OSCE report details Russian crimes against Ukrainian detainees

Russia has illegally and systematically detained thousands of Ukrainian civilians since 2014, according to a report presented by three legal experts to a session in Vienna of the Organization for Security and Cooperation in Europe (OSCE).

The three said they had "reasonable grounds" for believing that crimes against humanity and war crimes had been committed over the period. Russia seized the Crimean Peninsula in 2014 before launching a full-scale invasion of Ukraine in February 2022.

At the end of February, 45 of the 57 OSCE member states commissioned a report on the detention of Ukrainian civilians, making use of OSCE procedures that allow such investigations without the permission of the country affected.

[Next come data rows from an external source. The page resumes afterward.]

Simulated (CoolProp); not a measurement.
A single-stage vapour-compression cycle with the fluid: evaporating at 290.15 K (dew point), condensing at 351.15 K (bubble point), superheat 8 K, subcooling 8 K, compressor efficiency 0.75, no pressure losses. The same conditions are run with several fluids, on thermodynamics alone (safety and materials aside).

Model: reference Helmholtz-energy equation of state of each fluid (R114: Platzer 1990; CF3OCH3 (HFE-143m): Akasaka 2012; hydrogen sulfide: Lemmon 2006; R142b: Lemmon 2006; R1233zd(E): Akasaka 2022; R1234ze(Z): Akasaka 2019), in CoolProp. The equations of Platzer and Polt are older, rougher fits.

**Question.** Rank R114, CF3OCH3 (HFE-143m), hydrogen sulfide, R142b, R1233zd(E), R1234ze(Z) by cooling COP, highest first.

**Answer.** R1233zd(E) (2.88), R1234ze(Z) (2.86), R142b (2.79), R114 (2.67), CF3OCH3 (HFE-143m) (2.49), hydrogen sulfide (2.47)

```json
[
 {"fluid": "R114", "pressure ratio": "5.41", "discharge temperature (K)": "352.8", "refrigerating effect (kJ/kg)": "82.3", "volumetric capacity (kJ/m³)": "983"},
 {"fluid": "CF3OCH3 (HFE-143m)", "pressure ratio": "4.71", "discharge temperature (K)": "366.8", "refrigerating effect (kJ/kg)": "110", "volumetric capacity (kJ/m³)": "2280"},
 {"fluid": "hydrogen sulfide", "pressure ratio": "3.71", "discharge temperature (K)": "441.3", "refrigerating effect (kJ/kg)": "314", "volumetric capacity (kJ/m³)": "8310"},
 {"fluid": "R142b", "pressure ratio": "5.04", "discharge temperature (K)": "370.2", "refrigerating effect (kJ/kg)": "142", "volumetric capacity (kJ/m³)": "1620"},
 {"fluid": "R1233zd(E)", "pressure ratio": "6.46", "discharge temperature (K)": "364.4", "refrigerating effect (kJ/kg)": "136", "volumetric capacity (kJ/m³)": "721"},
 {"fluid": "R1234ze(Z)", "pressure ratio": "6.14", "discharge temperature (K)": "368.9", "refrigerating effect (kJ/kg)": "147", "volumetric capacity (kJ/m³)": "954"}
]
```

The three experts - Veronika Bilkova from the Czech Republic, Cecilie Hellestveit from Norway and Elina Steinerte from Latvia - were unable to say precisely how many people had been detained in Ukraine over the period.

But the number was in the thousands, they said based on documents and oral evidence from Ukrainian officials, victims and witnesses.

According to this information, detainees had been subjected to sexual violence, hunger and thirst. The experts also referred to the killing of detainees and prisoners, as for example in Bucha near Kiev in 2022.

The arbitrary detention of a large number of Ukrainian civilians appeared to be a "defining feature of the Russian Federation's policy in the temporarily occupied territory," the report said.

Detainees had been accused of supporting the Ukrainian army or rejecting the Russian operation, with the aim of sowing fear and forcing cooperation with the Russian side, it said.